This is the first of a 10-part series examining some of the best performances by the Nigeria national team over the last two decades i.e. from January 1, 2001 to date.
This will strictly cover competitive internationals, so there is no place for, say, Nigeria’s friendly wins over Argentina in 2011 and 2017, or the win against France in 2009. There is also the possibility that a defeat might find its way into the ranking, if the actual performance was impressive enough to warrant it. Football is, after all, low-scoring and, as such, highly amenable to the effects of luck.

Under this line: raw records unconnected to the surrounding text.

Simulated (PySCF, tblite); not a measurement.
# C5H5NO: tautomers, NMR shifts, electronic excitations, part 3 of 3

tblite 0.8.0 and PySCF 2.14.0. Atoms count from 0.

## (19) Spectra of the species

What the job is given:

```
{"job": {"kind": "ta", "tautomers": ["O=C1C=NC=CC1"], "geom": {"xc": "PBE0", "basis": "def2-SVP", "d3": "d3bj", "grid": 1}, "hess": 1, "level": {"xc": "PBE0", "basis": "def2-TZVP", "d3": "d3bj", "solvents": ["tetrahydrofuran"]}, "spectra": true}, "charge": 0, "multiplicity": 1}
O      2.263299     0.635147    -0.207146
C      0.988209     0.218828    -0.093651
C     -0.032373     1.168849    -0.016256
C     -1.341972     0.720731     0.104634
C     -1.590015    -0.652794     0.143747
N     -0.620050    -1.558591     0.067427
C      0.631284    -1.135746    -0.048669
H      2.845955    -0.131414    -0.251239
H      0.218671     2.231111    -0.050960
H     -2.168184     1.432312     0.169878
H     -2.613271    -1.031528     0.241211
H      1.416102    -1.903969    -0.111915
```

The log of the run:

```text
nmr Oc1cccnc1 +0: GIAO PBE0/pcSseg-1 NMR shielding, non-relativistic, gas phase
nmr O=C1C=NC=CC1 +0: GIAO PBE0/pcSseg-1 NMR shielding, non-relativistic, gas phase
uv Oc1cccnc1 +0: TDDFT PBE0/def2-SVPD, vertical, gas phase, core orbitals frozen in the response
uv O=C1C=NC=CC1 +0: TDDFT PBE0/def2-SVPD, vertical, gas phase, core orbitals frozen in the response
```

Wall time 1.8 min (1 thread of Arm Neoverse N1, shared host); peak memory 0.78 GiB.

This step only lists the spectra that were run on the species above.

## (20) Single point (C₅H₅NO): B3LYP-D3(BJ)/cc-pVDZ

The first entry goes back 19 years, to a lively little kick-about in the desert that produced four goals and nipped in the bud perhaps the greatest Cinderella story football would have ever seen.
Date: July 1, 2001
Venue: Al-Merrikh Stadium, Omdurman
On the surface of it, victory over Sudan seems hardly remarkable. Context, however, is everything.
It may be difficult, 19 years on, to properly convey the stakes and the pervasive apprehension at play ahead of this fixture in Omdurman, but here goes.
Six matches into an eight-match qualifying series for the 2002 World Cup, Nigeria had accrued 10 points, two fewer than a George Weah-inspired Liberia. A sequence of only two wins in the opening five had led to the sack of Jo Bonfrere and the turning over of the Super Eagles’ fortunes to a trio of coaches: Amodu Shaibu, Stephen Keshi and Joe Erico.
Crucial to this perilous state of affairs was a complete incompetence on the road. From nine available points away from home against Liberia, Ghana and Sierra Leone, Nigeria had only gained one – via a goalless draw against a decidedly under-strength Black Stars – and had only scored once on their travels.
The Amodu-led consortium put its best foot forward in its first game in charge, masterminding a composed 2-0 win over group leaders Liberia in Port Harcourt to narrow the margin at the top. Following that, wins against Madagascar and Namibia over in Africa Cup of Nations qualifying put Nigeria through to the tournament in Mali; most noteworthy was the fact that the latter of those victories came in Windhoek.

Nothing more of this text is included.